Saturday, March 26, 2016


If you are a long time reader of this blog or have stumbled upon it, let me give you some background of what I am currently posting. I have these flashes of memory not of this life that pop into my head on a daily basis. It usually happens when I am walking to and from work, and any other time when I am walking. I am not sure if these memories are from a past life, a half-remembered dream, or some fictional character who has popped into my head showing me a story that they want to see written down. Whatever the case may be, I've decided to start writing these memories down in this blog as a sort of a free write exercise, to get myself back into writing and to store these memories somewhere so they are out of my head.

I should note that not all of these memories are from the past. Some of them are from some strange future and sometimes they happen on different planets.

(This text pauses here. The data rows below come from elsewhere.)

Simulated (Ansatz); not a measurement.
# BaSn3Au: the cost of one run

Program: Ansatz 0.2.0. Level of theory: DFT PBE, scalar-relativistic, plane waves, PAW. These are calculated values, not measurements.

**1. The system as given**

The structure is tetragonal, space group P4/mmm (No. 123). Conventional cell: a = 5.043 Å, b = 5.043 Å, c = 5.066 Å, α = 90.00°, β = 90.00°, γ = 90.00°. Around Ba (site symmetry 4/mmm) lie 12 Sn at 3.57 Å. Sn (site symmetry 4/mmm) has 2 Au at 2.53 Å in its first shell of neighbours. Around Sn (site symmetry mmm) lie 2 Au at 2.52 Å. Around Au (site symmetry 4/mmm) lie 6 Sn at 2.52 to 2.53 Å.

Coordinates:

And they won't be complete stories either with a beginning, middle, and end. They will be memory fragments, dream fragments, like half-remembered songs. In other words, they may not make sense because they aren't suppose to make sense. 

Thursday, March 24, 2016

First past life memory. I was in junior high, and had read my first book about the concept of reincarnation. I cannot remember what I was doing or what triggered the memory, but this is the memory I saw in my mind which I can still see very clearly even today.

I am standing at the top of a castle. I look down and I can see that I am very, very high up. I look up and around, all I can see is land and trees far as my eyes can see. I look down at myself. I am wearing some type of long gown. The gown looks to be made of silk and it has pearls sewn into the fabric. My hair is long I think because it is done up in braids which have been wound around my head. I am young at least I feel young. I am not wearing a ring, which may mean I am not married. I have a necklace, a choker really, made out of some strange type of bead. I wish I had a mirror so I could see what I really look like.

I feel the top of my head and I have some type of cap on or bonnet made out of the finest wool. The fabrics I am wearing feel so different than modern fabric. I feel a draft underneath my skirt. I don’t think I am wearing any underwear, but I am too afraid to check.

Emotions come over me. I feel sad, heartbroken, but I have no memories of why these emotions are with me. In my vision, I see myself having a memory of standing exactly where I am standing now and wondering if I should fling myself off the castle wall. There is no moat around the castle, so any fall would mean instant death. In my past life memory, I have more past life memories of being this age and not growing any older. I think this means I have never had long past lives. The lives I have memories of were short, meaning I never see myself being older than 20 years old.  

I am not sure why there is no one about, but judging from the light in the sky it must be early dawn because the sky is a mixture of pink and yellow clouds.  If this is a castle, it must be poorly defended since I do not see anyone standing watch on this part of the castle.
I put my arms around myself so I can give myself a hug. I am not sure if this is a modern gesture or if people have been comforting themselves like this since the beginning.

I can hear a voice calling me. It’s a woman’s voice. I have a memory of this woman, which is dropped into my brain like raindrop. She's my nurse, which I guess means she is my servant. She has been looking for me, and has now discovered my hiding place. I want to scream at her to leave me alone, but I don’t. This version of myself seems so helpless. She is, I am fragile. I feel my waist. I don’t think I have been very well because I can feel my ribs sticking out. I take one more look around, at the land, my father’s land, our land, and head to the door which has just opened.